Quest snaps up Vintela to aid with Windows integration

Management vendor Quest Software on Tuesday said it would spend $56.5 million in cash to acquire privately held Vintela, which develops software to integrate Microsoft management tools with other platforms.

The acquisition brings together two companies focused on managing and extending Windows resources, most notably Active Directory. Quest, which develops application, database and Windows management software, plans to use Vintela’s integration technology to push itself into the identity management arena including providing support for cross-platform user provisioning, password management and end-user self-service applications.

Quest says its long-term strategy is to extend Active Directory so companies can use it to manage and secure their Unix, Linux, Macintosh and Java platforms.

“When you start trying to scale the Microsoft environment to a very large enterprise and deal with the management issues around hundreds of servers and tens of thousands of desktops it overwhelms some of the pieces you get out of the box with Microsoft. At that point you need third-party products,” says Phil Schacter, vice president and research director with the Burton Group.
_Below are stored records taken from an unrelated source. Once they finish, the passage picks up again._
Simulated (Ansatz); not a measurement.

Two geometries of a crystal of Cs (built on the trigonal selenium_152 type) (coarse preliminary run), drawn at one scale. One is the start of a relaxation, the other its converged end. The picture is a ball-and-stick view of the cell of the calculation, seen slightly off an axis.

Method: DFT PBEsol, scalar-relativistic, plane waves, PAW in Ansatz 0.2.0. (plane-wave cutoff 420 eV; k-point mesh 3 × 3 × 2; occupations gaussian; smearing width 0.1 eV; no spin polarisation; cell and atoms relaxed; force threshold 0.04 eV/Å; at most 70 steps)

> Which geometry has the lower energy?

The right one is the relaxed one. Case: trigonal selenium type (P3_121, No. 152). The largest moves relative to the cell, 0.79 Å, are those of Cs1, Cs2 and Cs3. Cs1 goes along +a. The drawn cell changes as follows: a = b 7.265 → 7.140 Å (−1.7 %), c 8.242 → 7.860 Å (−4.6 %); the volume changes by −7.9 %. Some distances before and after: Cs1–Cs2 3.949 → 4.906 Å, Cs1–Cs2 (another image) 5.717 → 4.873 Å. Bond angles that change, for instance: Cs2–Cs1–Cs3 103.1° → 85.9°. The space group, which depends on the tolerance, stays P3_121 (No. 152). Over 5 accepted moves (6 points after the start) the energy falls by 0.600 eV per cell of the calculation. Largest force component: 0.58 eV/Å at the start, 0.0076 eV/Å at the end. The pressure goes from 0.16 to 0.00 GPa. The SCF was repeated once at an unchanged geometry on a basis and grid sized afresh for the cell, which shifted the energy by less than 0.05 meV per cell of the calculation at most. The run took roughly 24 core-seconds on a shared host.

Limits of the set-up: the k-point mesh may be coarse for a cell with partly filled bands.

Schacter says the marriage of Quest and Vintela could become a good one for IT executives. “If they are a large Windows shop there is a likelihood they are already Quest customers. Now they have a better approach on how to do things such as single sign-on from a Unix environment leveraging Active Directory. It is one more tool that helps solve some sub-set of the day-to-day interoperability problems without having to deal with another small vendor.”

Quest, which is based in Irvine, Calif., has been acquiring companies over the past few years to build its management and Active Directory business, including Fastlane Technologies in 2000 for its directory management tools, and Aelita in 2004 for its directory and Exchange management software.

Vintela, which is based in Lindon, Utah, has been rising on the radar screen lately with a set of tools for integrating non-Windows platforms with Active Directory, Microsoft Operations Manager (MOM) and System Management Server (SMS). The tools include Vintela Authentication Services for cross-platform identity management; Single Sign-on for Java, which integrates J2EE environments with Active Directory; Group Policy, which extends that Active Directory desktop and server management feature to Unix and Linux; and Management Extensions, which extends SMS to Unix, Linux and Macintosh-based systems.

“This acquisition extends the plan and strategy we put in place years ago, which is we migrated people to Active Directory and we built a whole bunch of tools and systems to manage Active Directory,” says David Waugh, vice president of product management for Windows solutions at Quest. “Now this is just an evolutionary play for us to take that next step where companies are trying to integrate a number of platforms and reduce the number of platforms that they have to manage, for things like identity, as well as extending system management from a single Windows centric perspective out and be able to touch other platforms with things like SMS.”

The acquisition leaves Centrify as the lone independent company developing integration software focused on marrying Active Directory with other platforms.

“The key thing for any start-up competing against a bigger vendor is focus and execution,” says Tom Kemp, CEO of Centrify. “We are simply focusing on Active Directory. Out strategy is to out-perform from a technology perspective, be highly focused and provider deeper and broader solutions around Active Directory.”